November 17, 2020 - 11:50am

Nice guys finish last…or do they? David Bodanis thinks they don’t – or at least, in the long term, it’s more often the bad guys bringing up the rear. In his new book ‘The Art of Fairness: The Power of Decency in a World Turned Mean,’ the writer argues that there are two ways to succeed.

Firstly, as we’re all too familiar with: by a will to power, through division and fear. Bodanis’s extended essay on Josef Goebbels unpacks this path, though readers will think of contemporary examples.

Secondly, through fairness, exemplified by three characteristics of listening to those around you, giving generously, and defending the good (i.e. being savvy enough not to be taken for a ride). Franklin D. Roosevelt is the extended case study for this approach, not least because he and Goebbels were contemporaries.

Bodanis spells out why Goebbels’s unfairness (not to mention his inhuman indecency) eventually sowed the seeds of his downfall; for example, by driving Jewish and Polish scientists, and therefore key breakthroughs like penicillin, into the arms of the Allies. By contrast, Roosevelt’s legacy lives on to this day and he is widely regarded as one of America’s greatest presidents.

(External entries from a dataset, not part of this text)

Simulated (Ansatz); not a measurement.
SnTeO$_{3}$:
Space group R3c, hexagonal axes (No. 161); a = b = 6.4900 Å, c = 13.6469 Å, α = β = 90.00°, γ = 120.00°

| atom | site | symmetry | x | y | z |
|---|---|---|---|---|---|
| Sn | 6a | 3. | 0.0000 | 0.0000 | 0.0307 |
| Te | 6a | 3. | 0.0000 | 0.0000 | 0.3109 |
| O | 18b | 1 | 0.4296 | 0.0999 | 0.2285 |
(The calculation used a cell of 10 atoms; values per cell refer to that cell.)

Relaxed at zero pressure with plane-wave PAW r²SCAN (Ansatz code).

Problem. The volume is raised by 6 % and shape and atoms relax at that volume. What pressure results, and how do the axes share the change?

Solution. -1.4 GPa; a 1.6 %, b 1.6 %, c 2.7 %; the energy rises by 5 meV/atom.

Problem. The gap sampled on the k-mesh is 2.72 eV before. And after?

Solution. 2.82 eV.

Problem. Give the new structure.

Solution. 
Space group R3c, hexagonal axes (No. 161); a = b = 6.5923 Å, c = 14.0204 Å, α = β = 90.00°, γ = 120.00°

Other stories of fairness-driven success in the book, from heroic pilots to debutante-turned militia leaders, show that fairness isn’t the same as niceness. Many were personally gruff or grumpy, though civil, and none were naïve. Neither were they saints, and Bodanis is careful to point out where they failed to live up the standards of fairness — like Roosevelt interning Japanese citizens during World War II.

What they share is character, borne out of repeatedly choosing the more virtuous path.

Bodanis is careful not to push too hard on the causes behind these choices. In the main, he lets the stories speak for themselves. My guess, however, is that Bodanis (perhaps reluctantly) has concluded that our great religious traditions hold at least part of the answer for living a fair life.

But here we come to a familiar conundrum, because most people in the West now don’t believe in the metaphysics underlying these traditions, or the authority of the books they rest on. If you don’t believe there is a transcendent justice, a source of fairness (who listens, gives and defends the good) behind the universe, then you need to pursue fairness and decency for its own sake.

That’s a praiseworthy, noble and difficult path. On the other hand, Bodanis implies, though never quite says, that you might have a better shot if you believe, like Roosevelt did, that all that lasts is “Faith, hope and charity…” and see them as ”constraints no mortal should dare to break”.

In an increasingly chaotic and uncertain world, it’s more important than ever that we, at the very least, bear this message in mind and keep faith in the power of fairness.